Human rights organizations are hoping to build on the momentum of a recent resolution approved by the Whitefish City Council in Montana, which declared the city’s intention “to take a stance in support of diversity, inclusion of free speech, and freedom of assembly… and condemn ideologies, philosophies, and movements that deny a quality of human rights and opportunities,” as reported by the Whitefish Pilot.
That resolution, which was more of a symbolic gesture than an enforceable law, was spurred by the arrival of Richard Spencer to the community, a white nationalist who has declared his aspirations to create a “white ethno-state on the North American continent,” according to the Anti-Defamation League.

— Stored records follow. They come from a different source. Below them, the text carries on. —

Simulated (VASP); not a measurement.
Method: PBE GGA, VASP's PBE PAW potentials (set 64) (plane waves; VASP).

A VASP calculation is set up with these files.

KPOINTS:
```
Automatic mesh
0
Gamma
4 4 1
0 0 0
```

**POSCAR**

Activists in the small town of Whitefish, MT are now preparing to turn that resolution into an actual non-discrimination ordinance.
The ordinance would protect Whitefish citizens from unfair discrimination, and is specifically directed at housing, employment, and public accommodation protection for lesbian, gay, bisexual, and transgender residents. Various Montana cities have tried to pass similar legislation in the past few years; some were successful, such as in Missoula and Helena, while other city councils couldn't pass their ordinances, such as in Dillon and Billings.
The prospective ordinance is being pushed by two human rights groups, the Montana Human Rights Network and the American Civil Liberties Union of Montana.
“Part of the role of government is to make sure all its citizens and visitors are treated with dignity and respect,” said Niki Zupanic, Public Policy Director at ACLU of Montana, to the Whitefish Pilot. “The Whitefish City Council could help make that a reality for more people by passing a local LGBT non-discrimination ordinance.”